Tuesday, November 18, 2014

Good Mourning

Micah and I went to a cool exhibit at the Metropolitan Museum of Art last weekend.  Cool as a crypt, in fact.  Death Becomes Her:  A Century of Mourning Attire explored the 18th and 19th century custom of mourning as expressed through clothing and jewelry.  I want to bring mourning clothes back.  (Unlike Justin Timberlake who just wants to bring Sexy back.)

This Elle magazine review describes the exhibit much better than I could, thanks to the talent of  journalist, Rebecca Moss.  I liked her article, so I googled her.  Reminds me of a way more put together Bridget Jones.

Pale mannequins draped in dark shades that seemed to float through the room, though they were motionless...








... as Gabriel Fauré's Requiem set the tone.  There seemed to be a swirling, foggy mist, though there wasn't.




Hair of the deceased worn as jewelry




Quotes on the subjects of death and mourning, projected onto the walls, faded in and out, ghostlike. Among them...

“Black is becoming; and young widows, fair, plump, and smiling, with their roguish eyes sparkling under their black veils are very seducing,” Robert De Valcourt, The Illustrated Manners Book: A Manual of Good Behavior and Polite Accomplishments.

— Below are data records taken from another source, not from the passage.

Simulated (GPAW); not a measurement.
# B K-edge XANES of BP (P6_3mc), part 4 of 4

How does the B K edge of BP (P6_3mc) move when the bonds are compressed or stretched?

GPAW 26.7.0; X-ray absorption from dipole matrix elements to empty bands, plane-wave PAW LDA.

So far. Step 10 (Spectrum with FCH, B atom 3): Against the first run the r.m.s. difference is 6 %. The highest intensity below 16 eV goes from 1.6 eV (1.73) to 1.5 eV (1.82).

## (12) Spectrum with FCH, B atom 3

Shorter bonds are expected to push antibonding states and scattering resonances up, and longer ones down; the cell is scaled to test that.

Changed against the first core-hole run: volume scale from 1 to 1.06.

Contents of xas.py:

Framed illustrations from the turn of the century (not the last one... the one in 1901) Life magazine series traced the path of a young widow as she transitioned from married woman to available woman. You can enjoy the illustrations at this website.  I don't know how accurate is the image of the grieving woman as alluring and the other women as suspicious and resentful. 19th century perspective, male perspective, both/neither, accurate/inaccurate?  In the last installment, she decides to join a convent where even the clergymen lurk in the background, eyeing her. I bought a first edition of the Life book that contains the series, on Ebay, for Micah, as a remembrance of our day at the museum. It's a big book - 18" x 12" or so.  










Marie Antoinette's final order from her favorite dressmaker, Rose Bertin, was for black mourning clothes when Louis XVI was executed.  The authorities denied her the right to wear them for her transport to her own execution though she felt somewhat comforted that the white she was told to wear was the original mourning color for Queens of France.  

Pictured:  praying at Conciergerie, awaiting trial, under guard, wearing mourning

Marie Antoinette's mother wore mourning for her husband (Francis I) 
from the time of his death until her own fifteen years later.